An update on Aussie house price declines - Milford Asset

An update on Aussie house price declines

David Rigby

Senior Analyst

David is a Senior Analyst, based in the Sydney office, with a particular emphasis on Australian equities, including IPOs. Prior to joining Milford in March 2014, David was a senior equity research analyst with Goldman Sachs and Credit Suisse in London covering the support services sector. In his 10 years overseas his remit spanned small caps to FTSE100 firms in industries as diverse as recruitment, temporary power, equipment rental, distribution, testing & inspection, facilities management, BPO and credit analytics. He holds a Masters of Management Studies and a BSc from Victoria University of Wellington, where he studied Technology Management, Physics and Mathematics.

Since our last blog on Australian housing in December last year prices have continued to fall, but the pace of declines has eased somewhat, and cautious optimism has begun to emerge. Certainly, auction clearance rates have recovered somewhat from very low levels (led by Sydney), fixed mortgage rates have come back a little, and there are anecdotal reports of new life in investor lending. Also, while Labour continues to lead in the polls ahead of a general election on 18 May, the rhetoric around cutting CGT discounts and removing negative gearing has markedly softened of late.

Source: Corelogic

No doubt these signs are encouraging. However, it is worth keeping in mind that sales volumes are still depressed (at around half peak levels), while residential construction activity is only now starting to come off the boil resulting in weakening employment lead indicators (including SEEK job ads and recruitment company volumes). Increased unemployment could, of course, result in further cuts to the Reserve Bank’s cash rate, the majority of which would likely be passed on to borrowers. But the 7.25% reference rate used in serviceability assessments would be unchanged at 7.25%, meaning borrowing limits also wouldn’t change and muting the degree to which lending could rise.

Source: SEEK

On top of this, the roll out of Comprehensive Credit Reporting and enforcement of Responsible Lending standards continues to weigh on credit availability. Mortgage approvals are still falling, and from September 1 the Big Four banks will be required to provide full visibility on consumer lending for the first time. This should improve the accuracy of loan applications and make it harder to ‘forget’ loans secured from other lenders, but again it would incrementally limit credit availability.

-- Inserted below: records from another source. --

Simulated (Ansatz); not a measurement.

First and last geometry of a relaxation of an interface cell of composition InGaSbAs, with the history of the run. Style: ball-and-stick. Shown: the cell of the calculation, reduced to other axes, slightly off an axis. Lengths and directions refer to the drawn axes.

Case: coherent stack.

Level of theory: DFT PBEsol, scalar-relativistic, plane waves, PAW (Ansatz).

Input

All in all, this may already be the worst housing downturn Australia has seen in 40 years (Corelogic now has Sydney prices just over 14% below mid 2017 highs, with Melbourne closing in on an 11% fall and national prices down over 7%), and perhaps the slope will be less steep from here. But it may be premature to call a bottom. Meaning Australian (and New Zealand) banks aren’t out of the woods just yet.

Disclaimer: This is intended to provide general information only. It does not take into account your investment needs or personal circumstances. It is not intended to be viewed as investment or financial advice. Should you require financial advice you should always speak to an Authorised Financial Adviser. Past performance is not a guarantee of future performance.